According to Statistics Canada, exports of traditional Canadian commodities (ie. farm, fishing, and intermediate food products fell 5.3% this July—a decline that was buoyed by an increase in Canadian gold exports.
Via Statistics Canada,
“[The] declines [in exports of farm, fishing and intermediate food products] were partially offset by an 8.5% increase in exports of metal and non-metallic mineral products in July.
Gold exports contributed the most to the gain, on higher exports of refined gold to the United States and transfers of gold within the banking sector.”
However, it wasn’t just the U.S. that showed a preference for Canadian gold over the country’s staple exports…
“. . . Lower exports to China (metal ores and pork) were partially offset by higher exports to Hong Kong (gold).”
With the trade war between the U.S. and China set to drag on into its second year, the global demand for safe-haven investments such as gold and other precious metals is only likely to increase. In 2018, unwrought gold, silver, and platinum group metals and their alloys were already the #1 export to Canada-European Union Comprehensive Economic and Trade Agreement (CETA) member countries, contributing to $10.6 billion in trade.
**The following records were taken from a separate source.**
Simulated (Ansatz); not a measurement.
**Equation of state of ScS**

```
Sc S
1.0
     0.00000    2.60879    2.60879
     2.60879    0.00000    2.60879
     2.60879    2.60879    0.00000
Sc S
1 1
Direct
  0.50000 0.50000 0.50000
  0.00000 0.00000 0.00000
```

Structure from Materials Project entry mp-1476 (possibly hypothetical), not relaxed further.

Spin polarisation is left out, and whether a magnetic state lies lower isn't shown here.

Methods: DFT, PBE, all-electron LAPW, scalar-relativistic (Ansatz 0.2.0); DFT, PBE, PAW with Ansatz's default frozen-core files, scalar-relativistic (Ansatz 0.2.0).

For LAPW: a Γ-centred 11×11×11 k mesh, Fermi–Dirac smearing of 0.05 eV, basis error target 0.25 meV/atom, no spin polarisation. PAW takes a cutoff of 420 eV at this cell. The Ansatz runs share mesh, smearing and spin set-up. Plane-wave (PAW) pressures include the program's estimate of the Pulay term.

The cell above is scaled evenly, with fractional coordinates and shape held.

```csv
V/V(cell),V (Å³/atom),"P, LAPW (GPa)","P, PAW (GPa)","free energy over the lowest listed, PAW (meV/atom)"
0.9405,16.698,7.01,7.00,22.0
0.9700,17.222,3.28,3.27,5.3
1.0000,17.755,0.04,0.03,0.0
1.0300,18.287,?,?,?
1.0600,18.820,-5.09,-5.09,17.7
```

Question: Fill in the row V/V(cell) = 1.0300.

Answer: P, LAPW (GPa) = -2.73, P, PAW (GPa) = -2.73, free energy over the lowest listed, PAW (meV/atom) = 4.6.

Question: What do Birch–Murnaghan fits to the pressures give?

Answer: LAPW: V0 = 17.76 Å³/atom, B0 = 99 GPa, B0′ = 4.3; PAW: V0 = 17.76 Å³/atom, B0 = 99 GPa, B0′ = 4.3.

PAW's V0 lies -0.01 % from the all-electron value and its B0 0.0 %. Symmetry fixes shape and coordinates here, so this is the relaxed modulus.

Moreover, while gold may currently be struggling to breakout past US$1500, Citigroup recently announced that it could see the price per ounce of gold going as high as US$2000 within the next 2 years.
Via Bloomberg,
“We expect spot gold prices to trade stronger for longer, possibly breaching $2,000 an ounce and posting new cyclical highs at some point in the next year or two,” analysts including Aakash Doshi said in a note received Sept. 10 . . .
China, the world’s biggest gold producer, seems to agree with Citigroup’s forecast.
According to Bloomberg, Jerry Xie—executive vice president of China Gold International Resources Corp (the overseas division of state-owned China National Gold Group)—was quoted at the Denver Gold Forum having said,
“We [China Gold International Resources Corp] need more pipeline, especially in gold production . . . We’re currently looking for acquisition opportunities quite aggressively. We’re doing this on behalf of our parent company, not just for ourselves.”
Wrapping Up
Countries around the world are getting aggressive on gold—and with gold producers like China National Gold Group on the hunt for acquisitions, it’s time that retail investors do too.